Translated by
Nazia BIBI KEENOO
Published
September 10, 2025
Several groups in the textile and clothing sector in Portugal have announced the closure of production units and the dismissal of hundreds of employees. The associations that represent them are calling for emergency measures, such as layoffs and revitalization plans, so that companies can be genuinely restructured and both manufacturers and workers can be saved.

Companies in difficulty have been multiplying across Portugal for several weeks, with some trying to resume operations through revitalization plans and debt restructuring. However, many others have not reopened since the summer break.
According to Ana Dinis, director general of the Textile and Clothing Association of Portugal (ATP): “To deal with this crisis, the government and the European Union must adopt swift and concrete measures: a simplified layoff to help manage the workforce in periods of falling demand, instruments to support cash flow, and more flexible measures for companies to adjust,” she told ECO.
The expert, who holds a degree in International Relations and International Trade and has worked in the Portuguese textile and clothing industry since 2004, adds that, “firm measures against unfair competition are needed, such as an end to de minimis regimes, the application of specific taxes to ultra-fast fashion, and greater supervision within the European internal market.”
In the opinion of César Araújo, founder and CEO of Calvelex and president of the National Association of the Clothing and Apparel Industries (ANIVEC): “Companies need to restructure. And that’s only possible with the PER,” he told ECO, stressing that, “there has to be a simplified layoff for companies to get orders.”
“This situation can be solved with three measures: long-term debt, restructuring mechanisms with social security, and simplified layoffs,” he added.
“Europe has squandered its market, opened its doors, and we are witnessing the biggest tax fraud of the 21st century. There are more than 100 billion euros without customs control — it’s the biggest tax evasion.”
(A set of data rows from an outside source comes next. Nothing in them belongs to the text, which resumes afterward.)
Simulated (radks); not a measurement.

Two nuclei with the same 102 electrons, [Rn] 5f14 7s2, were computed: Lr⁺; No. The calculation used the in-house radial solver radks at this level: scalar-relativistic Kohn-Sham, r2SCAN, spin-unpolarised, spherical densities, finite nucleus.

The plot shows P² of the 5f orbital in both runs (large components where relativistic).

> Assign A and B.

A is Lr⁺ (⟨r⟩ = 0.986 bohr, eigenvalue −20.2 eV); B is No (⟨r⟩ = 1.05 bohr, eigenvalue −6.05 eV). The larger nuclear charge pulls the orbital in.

According to an activity survey for the first half of 2025, carried out by ATP in June, exports from the textile and clothing sector totaled €2.79 billion between January and June 2025 — a drop of 1.3% compared to the same period in 2024, which had already seen a 3.9% decline compared to 2023.
The latest survey reveals that 66% of companies reported a decline in turnover, and 67% recorded a drop in production in the first half of the year, with 65% anticipating a further decline in turnover in the second half.
Nevertheless, in Ana Dinis’ view, the Portuguese sector continues to maintain its capacity for innovation, differentiation, and internationalization.